Kernel Float is a header-only library for CUDA/HIP that makes working with reduced-precision floating-point types and vector arithmetic simple and expressive, with zero performance overhead.
CUDA/HIP natively offers several reduced precision floating-point types (__half, __nv_bfloat16, __nv_fp8_e4m3, __nv_fp8_e5m2)
and vector types (e.g., __half2, __nv_fp8x4_e4m3, float3).

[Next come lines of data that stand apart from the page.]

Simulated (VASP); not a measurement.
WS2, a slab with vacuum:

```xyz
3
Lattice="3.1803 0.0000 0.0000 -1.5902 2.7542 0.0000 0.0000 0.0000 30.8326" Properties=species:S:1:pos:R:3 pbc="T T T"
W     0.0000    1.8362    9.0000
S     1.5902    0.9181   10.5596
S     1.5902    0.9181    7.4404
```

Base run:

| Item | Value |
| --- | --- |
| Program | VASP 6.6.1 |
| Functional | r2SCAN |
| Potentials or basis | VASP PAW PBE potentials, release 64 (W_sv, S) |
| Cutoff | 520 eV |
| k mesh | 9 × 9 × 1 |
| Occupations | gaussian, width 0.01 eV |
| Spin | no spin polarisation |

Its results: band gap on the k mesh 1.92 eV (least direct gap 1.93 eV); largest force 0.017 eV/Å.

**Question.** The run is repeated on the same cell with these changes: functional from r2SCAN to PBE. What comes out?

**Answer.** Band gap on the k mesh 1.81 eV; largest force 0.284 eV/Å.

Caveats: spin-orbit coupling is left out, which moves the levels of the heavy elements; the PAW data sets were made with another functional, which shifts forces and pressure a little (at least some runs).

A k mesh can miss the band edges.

However, working with these types is cumbersome:
mathematical operations require intrinsics (e.g., __hadd2 performs addition for __half2),
type conversion is awkward (e.g., __nv_cvt_halfraw2_to_fp8x2 converts float16 to float8),
and some functionality is missing (e.g., one cannot convert a __half to __nv_bfloat16).
Kernel Float resolves this by offering a single unified vector type kernel_float::vec<T, N> that stores N elements of type T.
Internally, the data is stored using the optimal data layout for the given type.
Operator overloading (like +, *, &&) has been implemented such that the most optimal intrinsic for the available types is selected automatically.
Many mathematical functions (like log, exp, sin) and common operations (such as sum, range, for_each) are also available.
The generated assembly is identical to hand-written intrinsics code, meaning you get clean and maintainable source code without sacrificing performance.
In a nutshell, Kernel Float offers the following features:
- Single type
vec<T, N>that unifies all vector types. - Operator overloading to simplify programming.
- Support for half (16 bit) floating-point arithmetic, with a fallback to single precision for unsupported operations.
- Support for quarter (8 bit) floating-point types.
- Easy integration as a single header file.
- Written for C++17.
- Compatible with CUDA:
nvcc(NVIDIA Compiler) andnvrtc(NVIDIA Runtime Compilation). - Compatible with HIP:
hipcc(AMD HIP Compiler)
Below shows a simple example kernel that multiplies an input array by a constant and accumulates into an output array.
Each thread processes two elements.
#include "kernel_float.h"
namespace kf = kernel_float;
__global__ void kernel(kf::vec_ptr<const half, 2> input, int constant, kf::vec_ptr<float, 2> output) {
int i = blockIdx.x * blockDim.x + threadIdx.x;
output[i] += input[i] * constant;
}Notice how easy it would be to change the precision (for example, double to half) or the vector size (for example, 4 instead of 2 items per thread).
Check out the examples directory for some examples.
Here is how the same kernel would look for CUDA without Kernel Float.
#include <cuda_fp16.h>
__global__ void kernel(const half* input, int constant, float* output) {
int i = blockIdx.x * blockDim.x + threadIdx.x;
__half in0 = input[2 * i + 0];
__half in1 = input[2 * i + 1];
__half2 a = __halves2half2(in0, in1);
__half b = __int2half_rn(constant);
__half2 c = __half2half2(b);
__half2 d = __hmul2(a, c);
__half e = __low2half(d);
__half f = __high2half(d);
float out0 = __half2float(e);
float out1 = __half2float(f);
output[2 * i + 0] += out0;
output[2 * i + 1] += out1;
}Even though the second kernel looks a lot more complex, both generate nearly identical PTX code.
This is a header-only library. Copy the file single_include/kernel_float.h to your project and include it:
#include "kernel_float.h"Use the provided Makefile to generate this single-include header file if it is outdated:
make
If you use Kernel Float in scholarly work, please cite the following paper:
@article{heldens2025kernel,
author = {Heldens, Stijn and van Werkhoven, Ben},
title = {Kernel Float: Unlocking Mixed-Precision GPU Programming},
publisher = {ACM},
journal = {ACM Trans. Math. Softw.},
year = {2025},
doi = {10.1145/3779120},
}
Licensed under Apache 2.0. See LICENSE.